Bridging Poetry and the Subconscious With Visual Images
Terhi K. Cherry provides top tips on the creative life.
Posted April 28, 2021 | Reviewed by Matt Huston
Today’s post is by poetry facilitator and hypnotherapist Terhi K. Cherry.
As a poetry facilitator and a hypnotherapist, I support creativity tapping into the subconscious mind. We are not always fully cognizant of what we know, what we are thinking and what we are feeling. The subconscious is like a vault, containing our thoughts, feelings, beliefs, memories, the root causes of our problems and limitations, as well as solutions, our inner wisdom, and our creativity.
When not under pressure, the subconscious mind can provide novel insights, such as the sudden revelation you might get in the shower, or a resolution to a work problem as you walk away from your computer. We hold answers pertaining to our lives deep within yet may need creative ways to access these.
The subconscious mind is highly susceptible to visuals and imagery. Poetry, in particular, reaches into emotions through the language of the subconscious: imagery, symbolism, and metaphor.
Nature imagery can be especially powerful, such as in the work of late poet Mary Oliver. Her poetry was known for rich imagery of the natural world and the contemplation of what it means to be human. In the poem "Wild Geese," Oliver writes about the yearning to live a life of purpose, to be true to one’s own nature and needs; and how as humans we tend to find ourselves in the state of penance and suffering. She brings in an image of wild geese flying overhead, reminding us about belonging and endurance, how we are part of nature and enough the way we are.
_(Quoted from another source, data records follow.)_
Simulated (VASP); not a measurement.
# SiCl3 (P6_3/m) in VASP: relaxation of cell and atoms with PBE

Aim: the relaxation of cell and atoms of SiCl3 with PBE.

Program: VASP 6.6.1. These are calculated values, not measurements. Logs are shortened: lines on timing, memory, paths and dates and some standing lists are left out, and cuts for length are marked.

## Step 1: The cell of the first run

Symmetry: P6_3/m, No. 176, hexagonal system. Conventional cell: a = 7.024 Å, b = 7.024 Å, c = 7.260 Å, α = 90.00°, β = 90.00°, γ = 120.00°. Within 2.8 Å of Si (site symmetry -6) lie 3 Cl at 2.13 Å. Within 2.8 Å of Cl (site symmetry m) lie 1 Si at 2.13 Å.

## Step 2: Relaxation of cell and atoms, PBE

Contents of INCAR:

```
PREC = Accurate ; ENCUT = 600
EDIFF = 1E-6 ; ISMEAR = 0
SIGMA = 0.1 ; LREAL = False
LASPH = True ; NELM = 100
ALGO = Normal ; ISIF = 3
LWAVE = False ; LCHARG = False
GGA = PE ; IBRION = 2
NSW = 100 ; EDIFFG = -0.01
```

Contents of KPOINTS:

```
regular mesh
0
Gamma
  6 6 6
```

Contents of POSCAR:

How the poem came to be may well have been a revelation to Oliver. As poet and playwright Jack Grapes writes in his book Method Writing, perhaps Oliver did not consciously plan what she was going to write; perhaps the geese flying overhead captured her attention, and the lines of the poem came to her. The creative process can be unplanned and end up with a discovery. An important part of the process, as Grapes notes, is “a state of mind that allows you to risk getting lost.”
I use this idea in my poetry facilitation. I have developed a creative exercise that activates the subconscious mind using nature images. I first invite participants to start writing their own poem in response to something we have read together during a session, such as "Wild Geese."
Participants may begin with a feeling response to a line in the poem, connecting to something meaningful in their own lives. Participants keep writing for five to eight minutes, then pause. I invite participants to open a set of nature images I have provided (mountain, forest, desert, ocean, meadow) and choose one they are intuitively drawn to.
For a moment, participants explore the image chosen, letting it speak to them, and as soon as they feel called, return to their poem. Participants continue their poems with the insight from the image without worrying how it connects with the lines written earlier. From here the poetic exploration often takes a fascinating turn as the doors to the subconscious mind open.
The exercise works also with real nature, such as when looking out of the window or walking in the garden. In the garden, you might pay attention to the landscape, perhaps how flowers pop in yellow and pink or how stones and pebbles huddle on the ground, hiding the soil underneath. If you trust the process, what draws attention can convey messages if brought back into the poem.
Treating poem writing as a journey into the subconscious can help with self-discovery and increase a sense of self-awareness. Participants often comment on how the visual images invite them to take surprising turns, yielding new insights from a deeper place.